Wednesday, October 23, 2013

A Letter to Jean Anyon



This is a letter in dialogue with and memory of Jean Anyon, whose students opened a "letters to Jean" blog in her memory last month.


Dear Jean,



I first read Radical Possibilities about seven years ago when I was teaching kindergarten at a public school in a large urban district. I have been rereading the same copy this week and found a bit of marginalia on the first page of chapter one: "Okay, schools are part of that [the proactive role of the federal government in maintaining poverty]. So do I subvert from the inside? Is that the only way? How long can I maintain?"


The question remains for me today, especially knowing that I taught in the public school classroom for only another year and a half after I wrote that note to myself. I wonder about the toll and possibility for teachers when the work of teaching feels and materially exists as so isolating and individual. I think that your message in Radical Possibilities for collectivity and public discourse are crucial to social change and it has left me wondering about the interplay between the narratives of teaching that are "on the airwaves" right now. I wonder about how to remake the idea of what teaching is to include an activist agenda.


Last week Steve Forbes wrote in his op-ed piece in the LA Times about the "heroic effort of Wisconsin Governor Scott Walker" to diminish labor union rights. The article is titled, "Trampling the Rights of Teachers," and spins the unions as separate from and not supported by teachers. This is certainly the story of teacher unions I have long heard in the south. Here in North Carolina, a right to work [for less] state, the idea of collective action seems distant. And yet in other parts of the country labor union issues are alive. I am imagining that if the labor movement was really as dead as it sometimes appears, there would be no Steve Forbes articles hyping up anti-labor.



Just over a year ago the Chicago Teachers Union massive striking made the deal for a contract with pay raises and continued honoring of higher degrees and years of experience (and concessions for portions of teachers' evaluation to weigh student test scores per state law).
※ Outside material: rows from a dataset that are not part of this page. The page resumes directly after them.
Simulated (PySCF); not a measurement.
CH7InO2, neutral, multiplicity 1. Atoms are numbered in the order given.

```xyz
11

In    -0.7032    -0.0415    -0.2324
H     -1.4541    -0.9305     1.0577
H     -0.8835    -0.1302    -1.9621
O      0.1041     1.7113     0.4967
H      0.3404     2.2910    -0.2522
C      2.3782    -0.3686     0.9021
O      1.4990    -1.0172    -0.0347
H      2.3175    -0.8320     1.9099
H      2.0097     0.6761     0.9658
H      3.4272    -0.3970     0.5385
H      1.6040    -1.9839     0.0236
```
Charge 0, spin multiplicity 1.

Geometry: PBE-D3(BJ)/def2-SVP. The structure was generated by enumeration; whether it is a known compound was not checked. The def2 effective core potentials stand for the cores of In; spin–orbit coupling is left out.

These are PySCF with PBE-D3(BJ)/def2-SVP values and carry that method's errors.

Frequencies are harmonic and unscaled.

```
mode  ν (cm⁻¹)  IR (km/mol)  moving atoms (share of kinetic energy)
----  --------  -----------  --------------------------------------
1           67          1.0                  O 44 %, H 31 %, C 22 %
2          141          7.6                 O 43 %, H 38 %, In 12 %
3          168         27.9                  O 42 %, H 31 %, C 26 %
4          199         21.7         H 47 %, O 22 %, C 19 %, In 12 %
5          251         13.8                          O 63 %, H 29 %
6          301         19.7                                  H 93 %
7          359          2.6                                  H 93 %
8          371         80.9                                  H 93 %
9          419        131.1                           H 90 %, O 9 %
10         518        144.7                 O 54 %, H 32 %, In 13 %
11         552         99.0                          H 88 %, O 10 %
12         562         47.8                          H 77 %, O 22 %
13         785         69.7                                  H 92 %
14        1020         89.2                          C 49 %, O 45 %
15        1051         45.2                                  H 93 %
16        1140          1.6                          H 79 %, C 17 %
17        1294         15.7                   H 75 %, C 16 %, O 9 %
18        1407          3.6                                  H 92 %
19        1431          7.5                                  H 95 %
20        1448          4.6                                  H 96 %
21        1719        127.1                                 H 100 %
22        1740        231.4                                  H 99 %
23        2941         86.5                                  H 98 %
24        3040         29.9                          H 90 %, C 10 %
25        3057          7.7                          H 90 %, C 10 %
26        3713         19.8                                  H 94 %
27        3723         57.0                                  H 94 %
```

In the face of the current cuts to teacher pay in North Carolina, how is Chicago an image of possibility for teachers here? I wonder without labor unions what power is possible in our Moral Monday protests?


At the end of the Chicago strike Mayor Rahm Emmanuel said, "“This settlement is an honest compromise. It means returning our schools to their primary purpose: the education of our children.” I wonder about the mayor's purpose of schooling as separate from the action on the streets. In Service and Solidarity, John Trimbur names the need for seeing schools as sites of labor rather than places to get "ready" for work. Schools are already deeply entrenched in issues of work and workers and this is a source of learning and engagement in the authentic context of social struggle for teachers and their students. I wonder how we might name new counter narratives for the purposes of schooling.


In an article in International Socialist Review David Harvey says that to create social change we have to appropriate or create social institutions for the purpose of change with the idea in mind that these institutions can become the organs of a different social organization. What are the possibilities for appropriating or reclaiming spaces and time chunks inside schools and re-narrating these as sites of collective action? Teachers meetings? The teachers lounge? Three minute walk throughs? Peer observations? Parent-teacher conferences? Advisory committees? Teacher preparation?



In imagining what this could look like, I'll take on the last one for a moment. There was an article in Sunday's New York Times, "An Industry of Mediocrity" in critique of teacher preparation programs. It seems university teacher's colleges are another place in danger of private takeover and one that like the public schools could be a site for social action. The article calls for more rigor, higher standards for program entrance and training in entrepreneurial charter schools not college classrooms. These are interesting demands for pre-service teachers in states like North Carolina whose pay is being cut and where there are no pay increases associated with further university scholarship. So I wonder, rather than more "rigor," what if teacher preparation engaged students in understanding labor rights, community organizing and macroeconomics? What if Chicago CTU Local 1's 2012 striking was an image of possibility for teaching and learning? What if pre-service teachers found and considered together a history of teacher activism and engaged together in the kinds of critical literacy work that their students and no doubt they themselves if they become public school teachers will need.


Jean, your work has shown me images of (radical) possibility for social change in schools. And these beginning images seem to fodder more images, like that of Chicago. Since this counter story has come into my frame of reference, I can name it more easily as part of the work of teaching and learning. The stories are out there. I see one role for me as a literacy teacher and teacher advocate is to collect and share these stories and name them as teaching and use them as mentors to my own teaching practices. I am left wondering, though about my old question about sustainability. And maybe critical pedagogy's answer is that this struggle must continue resurfacing over and over, with no utopian ending available. Maybe another answer is in a shift in the question from how long can I maintain to how long can the social protest maintain? To focus on my own role and primacy is probably to continue the thread of teacher martyrdom. I wonder about striking the balance then, between an important focus on people, their lives and experiences and the systematic and collective-bound story necessary to unwind the grasp of individualism, private ownership and surplus value.